Pattern matching to eliminate Gmail reply history

I'm trying to clean up email threads by keeping only the latest reply. Here's an example of what I'm dealing with:

My new message

On Monday, July 5, 2021 at 2:15 PM John Doe <[email protected]> wrote:
> Previous message content here
>
>

I want to get rid of everything starting from the 'On' line. Right now I'm using this pattern:

\wrote.*$

But it only removes stuff after 'wrote:'. How can I adjust it to catch the entire reply history starting from 'On'? I'd appreciate any help with this!

hey there! i’ve dealt with this before. try using this regex pattern:

On.?\n.?wrote:.*$

it should catch everything from ‘On’ onwards. make sure to use the multiline flag (m) when applying it. hope this helps ya out!

I’ve found a solution that works well for this scenario. Instead of relying solely on regex, consider using a combination of string manipulation and pattern matching. First, locate the index of ‘On’ followed by a day and date. Then, use that index to slice the string, keeping only the content before it. This approach is more robust and handles variations in reply formats.

Here’s a Python snippet that demonstrates this:

import re

def clean_email(text):
    match = re.search(r'\nOn [A-Z][a-z]+,', text)
    if match:
        return text[:match.start()].strip()
    return text

# Usage
cleaned_text = clean_email(original_email_text)

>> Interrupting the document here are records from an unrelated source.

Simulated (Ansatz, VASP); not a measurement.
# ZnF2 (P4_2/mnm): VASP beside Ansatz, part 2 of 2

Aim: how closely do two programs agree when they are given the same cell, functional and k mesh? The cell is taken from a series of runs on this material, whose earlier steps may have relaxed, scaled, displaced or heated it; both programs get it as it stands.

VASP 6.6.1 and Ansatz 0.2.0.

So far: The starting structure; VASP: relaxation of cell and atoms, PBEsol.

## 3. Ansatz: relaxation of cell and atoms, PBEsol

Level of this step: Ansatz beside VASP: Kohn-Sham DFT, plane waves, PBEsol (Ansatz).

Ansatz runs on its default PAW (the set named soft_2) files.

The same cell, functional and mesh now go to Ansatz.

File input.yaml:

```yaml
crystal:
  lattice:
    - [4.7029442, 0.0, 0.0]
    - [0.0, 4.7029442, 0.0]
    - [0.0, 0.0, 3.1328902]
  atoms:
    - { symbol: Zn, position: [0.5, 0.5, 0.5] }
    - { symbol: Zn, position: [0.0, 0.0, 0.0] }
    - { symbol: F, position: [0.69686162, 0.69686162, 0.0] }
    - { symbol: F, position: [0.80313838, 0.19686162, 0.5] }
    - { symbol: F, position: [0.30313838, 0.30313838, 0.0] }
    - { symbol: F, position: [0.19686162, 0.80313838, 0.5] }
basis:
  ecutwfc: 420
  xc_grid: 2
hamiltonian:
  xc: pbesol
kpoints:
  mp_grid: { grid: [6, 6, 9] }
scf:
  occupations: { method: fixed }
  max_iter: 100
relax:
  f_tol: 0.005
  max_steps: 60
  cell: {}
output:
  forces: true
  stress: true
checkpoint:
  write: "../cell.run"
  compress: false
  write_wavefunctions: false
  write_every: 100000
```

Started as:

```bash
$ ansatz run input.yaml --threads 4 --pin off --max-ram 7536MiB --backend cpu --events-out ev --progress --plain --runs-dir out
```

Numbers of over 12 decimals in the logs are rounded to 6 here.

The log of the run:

This method is flexible and can handle different date formats and variations in the ‘On’ line.

I’ve had similar issues with email threads getting cluttered. What worked for me was using a regex pattern like this:

(?s)^On\s+.?(?:wrote|sent):.$

The (?s) flag enables dot-all mode, allowing the dot to match newlines. This pattern catches everything from ‘On’ through the end of the email, including variations like ‘sent:’ instead of ‘wrote:’.

One caveat - make sure to test thoroughly with different email formats. Some clients use slightly different reply structures. You might need to tweak the pattern for edge cases.

Also, consider using a library like email-reply-parser if you’re doing this at scale. It’s more robust than regex alone for complex threading scenarios.